7. In respect of buildings the burden of proof was on the Corporation to establish that the buildings were held or occupied for the purpose of factory. The description of buildings under clause (vi) of Section 2(h) is not in the same language as in respect of lands. While defining lands the words used are ‘other than’ but in respect of buildings such words are missing and therefore the Corporation has to lead the evidence to prove that the buildings held or occupied by the company were used for the purpose of factory and obviously the burden is on the person who claims exclusion.
8. In New Satgram Engineering Works and Anr. v. Union of India [AIR 1981 SC 124] this Court held that the difference in the language between the two expressions ‘used substantially’ and ‘solely used’ was obvious. It was emphasized that the user must be seen on the date of vesting. It was further made clear that the workshop or building constructed initially for the purpose of coal mine cannot by itself being diverted to other purpose and ceased to belong to the mines. It was noted that what is of the essence is whether the workshop or the building originally formed a part and parcel. The subsequent user may not be very material. In M/s Doypack System Pvt. Ltd. v. Union of India and Ors. [JT 1988 (1) SC 304 : AIR 1988 SC 782] this Court explained the meaning of phrases ‘pertaining to’ and ‘in relation to’ and ‘arising out of’. It was clarified that these expressions used in the deeming provisions are used in the expansive sense. It was observed as follows:
‘The words ‘pertaining to’ and ‘in relation to’ have the same wide meaning and have been used interchangeably for among other reasons which may include avoidance of repetition of the same phrase in the same clause or sentence, a method followed in good drafting. The word ‘pertain’ is synonymous with the word ‘relate’. The expression ‘in relation to’ (so also ‘pertaining to’) is a very broad expression which presupposes another subject matter.’

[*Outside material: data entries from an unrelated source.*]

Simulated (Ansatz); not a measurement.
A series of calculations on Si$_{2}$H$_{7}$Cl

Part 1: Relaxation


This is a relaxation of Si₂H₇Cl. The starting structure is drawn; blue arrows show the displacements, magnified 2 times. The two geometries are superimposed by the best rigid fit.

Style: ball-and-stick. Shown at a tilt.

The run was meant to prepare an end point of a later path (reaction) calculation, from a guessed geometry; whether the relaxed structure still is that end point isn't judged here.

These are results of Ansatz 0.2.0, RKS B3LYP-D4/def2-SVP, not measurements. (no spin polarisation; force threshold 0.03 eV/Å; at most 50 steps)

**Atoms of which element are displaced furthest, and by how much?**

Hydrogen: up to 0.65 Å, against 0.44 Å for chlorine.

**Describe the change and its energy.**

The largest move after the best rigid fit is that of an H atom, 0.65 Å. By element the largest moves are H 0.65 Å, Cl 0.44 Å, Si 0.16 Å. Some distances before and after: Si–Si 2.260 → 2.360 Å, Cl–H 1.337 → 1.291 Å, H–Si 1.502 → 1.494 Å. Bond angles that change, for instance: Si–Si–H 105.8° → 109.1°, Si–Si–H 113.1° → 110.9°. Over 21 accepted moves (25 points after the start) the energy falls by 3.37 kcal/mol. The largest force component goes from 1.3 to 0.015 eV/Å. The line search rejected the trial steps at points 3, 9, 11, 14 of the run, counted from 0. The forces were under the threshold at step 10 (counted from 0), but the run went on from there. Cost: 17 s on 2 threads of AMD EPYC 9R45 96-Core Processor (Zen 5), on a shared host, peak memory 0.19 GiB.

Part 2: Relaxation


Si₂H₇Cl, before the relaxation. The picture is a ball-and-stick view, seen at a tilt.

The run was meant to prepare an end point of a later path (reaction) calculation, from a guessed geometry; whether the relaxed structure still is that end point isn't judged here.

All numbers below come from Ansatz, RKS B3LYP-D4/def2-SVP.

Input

9. In the instant case, only PW-1 was examined by the plaintiffs whose evidence does not in any way help the plaintiffs.
10. So far as the shops are concerned in respect of which relief has been granted to the plaintiffs, it is noted that they came into existence after construction in 1974 i.e. subsequent to 1971. It has also come in evidence that the properties have been purchased and acquired out of the fund of the company. The trial Court categorically held that there was no evidence to show that any other business was being carried on there. In Writ Petition No.315 of 1980 it was brought on record that the Sugar Undertaking was held by the plaintiffs from July 1971 to January 1979 on behalf of the Corporation. Hence, the shops on Nainital Road were constructed out of the funds of the Sugar Undertaking and since the cash was converted into immovable properties, those shops were clearly covered by the definition of scheduled undertaking.
11. Above being the position, the appeals filed by the Corporation succeed in respect of the properties i.e. Maize colony while the appeals filed by the plaintiffs-Raza Buland Sugar Co. Ltd. stand dismissed.